Pillow version: 8.4.0
Tensorboard version: 2.7.0
gdown version: NOT INSTALLED or UNKNOWN VERSION.
TorchVision version: 0.11.2
tqdm version: 4.62.3
lmdb version: NOT INSTALLED or UNKNOWN VERSION.
psutil version: 5.9.0
pandas version: 1.3.5
einops version: 0.3.2
transformers version: NOT INSTALLED or UNKNOWN VERSION.
mlflow version: 1.22.0

For details about installing the optional dependencies, please visit:
    https://docs.monai.io/en/latest/installation.html#installing-the-recommended-dependencies

Loading dataset: 100%|████████████████████████████████████████████████| 6/6 [00:12<00:00,  2.04s/it]
Loading dataset: 100%|████████████████████████████████████████████████| 6/6 [00:14<00:00,  2.46s/it]
image shape: torch.Size([1, 314, 214, 234]), label shape: torch.Size([1, 314, 214, 234])
No weights were loaded, all weights being used are randomly initialized!
Training (0 / 30000 Steps) (loss=3.45243):  17%|███▋                  | 1/6 [00:09<00:45,  9.09s/it]
Traceback (most recent call last):
  File "code/experiments/ssl/ssl_finetune_train.py", line 332, in <module>
    main()
  File "code/experiments/ssl/ssl_finetune_train.py", line 321, in main
    global_step, dice_val_best, global_step_best = train(
  File "code/experiments/ssl/ssl_finetune_train.py", line 264, in train
    epoch_loss += loss.item()
RuntimeError: CUDA error: an illegal memory access was encountered
CUDA kernel errors might be asynchronously reported at some other API call,so the stacktrace below might be incorrect.
For debugging consider passing CUDA_LAUNCH_BLOCKING=1.

Tried a lot of ways but still cannot figure it out. Any thought what's going on here? Many thanks!
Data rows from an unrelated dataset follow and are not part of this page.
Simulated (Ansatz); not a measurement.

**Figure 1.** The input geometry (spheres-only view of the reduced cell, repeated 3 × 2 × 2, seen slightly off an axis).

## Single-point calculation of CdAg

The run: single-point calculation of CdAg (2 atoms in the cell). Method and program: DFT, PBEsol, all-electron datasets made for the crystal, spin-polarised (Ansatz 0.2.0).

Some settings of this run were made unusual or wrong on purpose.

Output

Nic-Ma commented 2 years ago

Hi @ZEKAICHEN ,

Thanks for your interest here, could you please help test with MONAI docker to avoid some environment issues? @ahatamiz Could you please help double confirm the issue?

Thanks in advance.

ahatamiz commented 2 years ago

Hi @ZEKAICHEN

Would you please specify the hardware that is used in this instance ?

Thanks

zackchen-lb commented 2 years ago

+-----------------------------------------------------------------------------+ | NVIDIA-SMI 450.142.00 Driver Version: 450.142.00 CUDA Version: 11.0 | |-------------------------------+----------------------+----------------------+ | GPU Name Persistence-M| Bus-Id Disp.A | Volatile Uncorr. ECC | | Fan Temp Perf Pwr:Usage/Cap| Memory-Usage | GPU-Util Compute M. | | | | MIG M. | |===============================+======================+======================| | 0 Tesla T4 On | 00000000:00:1E.0 Off | 0 | | N/A 33C P8 14W / 70W | 0MiB / 15109MiB | 0% Default | | | | N/A | +-------------------------------+----------------------+----------------------+

+-----------------------------------------------------------------------------+ | Processes: | | GPU GI CI PID Type Process name GPU Memory | | ID ID Usage | |=============================================================================| | No running processes found | +-----------------------------------------------------------------------------+

zackchen-lb commented 2 years ago

Hi there,

Thanks for the response! This is running on an AWS ec2 g4dn.xlarge instance with a single T4 GPU.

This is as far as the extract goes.